Distant Domain Transfer Learning

The Hong Kong University of Science and Technology
Department of Computer Science and Engineering


PhD Thesis Defence

Title: "Distant Domain Transfer Learning"

By

Mr. Ben TAN


Abstract

Transfer learning adapts and reuses knowledge from source domains for a target 
domain. It has attained much popularity in data mining and machine learning, as 
well as many other areas. A major assumption in many transfer learning 
algorithms is that the source and target domains should be closely related. 
This relation can be in the form of related instances, features or models, and 
measured by the KL-divergence or A-distance. However, if two domains are not 
directly related, performing knowledge transfer between these domains will not 
be effective. This source-target domain gap is a serious impediment to the 
successful application of transfer learning.

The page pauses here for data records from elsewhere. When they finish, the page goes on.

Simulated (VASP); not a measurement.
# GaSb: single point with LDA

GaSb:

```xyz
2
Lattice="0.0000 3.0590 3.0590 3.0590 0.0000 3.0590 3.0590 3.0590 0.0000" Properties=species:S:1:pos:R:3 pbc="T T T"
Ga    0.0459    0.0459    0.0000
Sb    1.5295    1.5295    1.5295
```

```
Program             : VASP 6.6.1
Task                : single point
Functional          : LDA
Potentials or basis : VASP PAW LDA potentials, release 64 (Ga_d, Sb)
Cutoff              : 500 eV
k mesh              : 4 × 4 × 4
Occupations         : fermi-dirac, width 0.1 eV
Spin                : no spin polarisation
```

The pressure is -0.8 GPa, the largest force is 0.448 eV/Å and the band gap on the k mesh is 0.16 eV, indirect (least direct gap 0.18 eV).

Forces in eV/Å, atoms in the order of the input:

In this thesis, we study a novel learning problem: Distant Domain Transfer 
Learning (abbreviated to DDTL). In DDTL, we aim to break the large domain gaps 
and transfer knowledge even if the source and target domains share few factors 
directly. For example, the source domain contains plenty of labeled text 
documents but the target domain is composed of image data, they have completely 
different feature spaces; or the source domain classifies face images but the 
target domain distinguishes plane images, they do not share any common 
characteristic in shape or other aspects, they are conceptually distant. The 
DDTL problem is critical and important as solving it can largely expand the 
application scope of transfer learning and help reuse as much previous 
knowledge as possible. Nonetheless, this is a difficult problem as the 
distribution gap between the source domain and the target domain is large.

Inspired by human transitive inference and learning ability, whereby two 
seemingly unrelated concepts can be connected by a string of intermediate 
bridges using auxiliary concepts, in this thesis we propose a novel learning 
framework: transitive transfer learning (abbreviated to TTL). The main idea of 
TTL is to transfer knowledge between distant domains by using some auxiliary 
intermediate data as a bridge. The distant domains can have heterogeneous 
feature spaces or homogeneous feature spaces but distant characteristics, and 
they can be connected by one or multiple intermediate domains. In this thesis, 
we also propose several learning algorithms under the TTL framework, including 
the instance-based, feature-based and model-based algorithms, to tackle the 
DDTL problem with different problem settings, and verify the proposed 
algorithms on some real world data sets.


Date:			Monday, 27 February 2017

Time:			11:00am - 1:00pm

Venue:			Room 4475
 			Lifts 25/26

Chairman:		Prof. Yaping Gong (MGMT)

Committee Members:	Prof. Qiang Yang (Supervisor)
 			Prof. Yangqiu Song
 			Prof. Nevin Zhang
 			Prof. Pascale Fung (ECE)
 			Prof. Wai Lam (Sys Engg & Engg Mgmt, CUHK)


**** ALL are Welcome ****